The Weber Case
To the Editor:
As I write, in early July, with the echoes still reverberating from the Supreme Court’s rejection of Brian Weber’s reverse-discrimination suit against Kaiser Aluminum and the United Steelworkers, it seems like a sour compliment to say of Carl Cohen’s fine analysis [“Why Racial Preference is Illegal & Immoral,” June] that he had all the arguments on his side, but not the votes. But it is a valid point. Law, after all, is supposed to be a matter of arguments, not arbitrary political will. Yet the majority on the Court made only the most cursory attempt to reconcile its ruling with the clear wording of the statute, with previous interpretations of it, or with the congressional debate at the time of its passage. The majority made no attempt, for example, to answer Mr. Cohen’s demolition of the claim that the Kaiser program was “voluntary.” The core of its justification was that it would be “ironic,” i.e., these Justices would not like it, if the 1964 Civil Rights Act turned out to ban discrimination in favor of minorities. Consequently, they decreed that it did not.

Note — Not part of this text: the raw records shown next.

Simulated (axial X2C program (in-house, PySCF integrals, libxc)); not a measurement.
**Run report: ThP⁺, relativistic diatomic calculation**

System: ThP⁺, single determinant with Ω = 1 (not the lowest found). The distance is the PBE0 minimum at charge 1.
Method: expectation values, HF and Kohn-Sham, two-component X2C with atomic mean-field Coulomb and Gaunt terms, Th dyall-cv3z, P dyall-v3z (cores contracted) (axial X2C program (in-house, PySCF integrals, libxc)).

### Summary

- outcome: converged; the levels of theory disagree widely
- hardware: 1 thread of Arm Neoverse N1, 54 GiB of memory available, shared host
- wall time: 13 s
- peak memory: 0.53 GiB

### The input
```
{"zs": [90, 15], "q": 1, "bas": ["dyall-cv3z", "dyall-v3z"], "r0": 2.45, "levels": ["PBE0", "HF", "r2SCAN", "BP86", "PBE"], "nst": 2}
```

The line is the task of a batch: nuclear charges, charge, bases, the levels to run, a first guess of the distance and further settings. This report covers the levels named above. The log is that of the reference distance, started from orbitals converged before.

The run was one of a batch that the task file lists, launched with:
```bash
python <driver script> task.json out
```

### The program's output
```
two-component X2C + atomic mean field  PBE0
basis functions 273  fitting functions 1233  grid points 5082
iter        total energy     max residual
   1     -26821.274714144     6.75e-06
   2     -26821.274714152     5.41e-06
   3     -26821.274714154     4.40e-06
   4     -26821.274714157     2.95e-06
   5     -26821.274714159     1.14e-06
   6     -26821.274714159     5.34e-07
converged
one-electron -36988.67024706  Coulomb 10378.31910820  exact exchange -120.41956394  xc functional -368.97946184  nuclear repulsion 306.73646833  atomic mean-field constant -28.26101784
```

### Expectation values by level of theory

This is government by men, not by law. In itself, that is a damning indictment of the decision. But the social policy that the Court is apparently endorsing would be equally far-reaching. It would result in the Lebanonization of America—i.e., the state-supervised distribution of benefits according to the size of various domestic factions, as in pre-civil-war Lebanon, where, of course, such a policy proved fatally inflexible and unjust.
Perhaps this abrogation of the principles of liberal pluralism can be defended. Many of its advocates certainly have the highest motives. But it should at least be announced and debated, rather than advanced by bureaucratic and judicial fiat, while politicians, intimidated by the names they might be called, avert their eyes.
I look forward to Mr. Cohen’s further comments on the issue.
[Senator] Orrin G. Hatch
United States Senate
Senator Hatch and readers are referred to Carl Cohen’s article, “Justice Debased: The Weber Decision,” beginning on p. 43 of this issue—Ed.
To the Editor:
In his informative article, Carl Cohen writes that on Brian F. Weber’s side in the case of Steel-workers v. Weber is “the Anti-Defamation League of B’nai B’rith (with some associated non-Jewish ethnic groups. . .)”
Mr. Cohen apparently is unaware that a powerful amicus curiae brief in behalf of Weber was filed by the Committee on Academic Nondiscrimination and Integrity. Our Committee is not an ethnic group and has been fighting for many years, together with the University Centers for Rational Alternatives, against the policies of reverse discrimination illegitimately read into the programs of affirmative action by HEW and other agencies of government.
New York City
Carl Cohen writes:
I was indeed unaware of the brief of the Committee on Academic Nondiscrimination and Integrity. My apologies.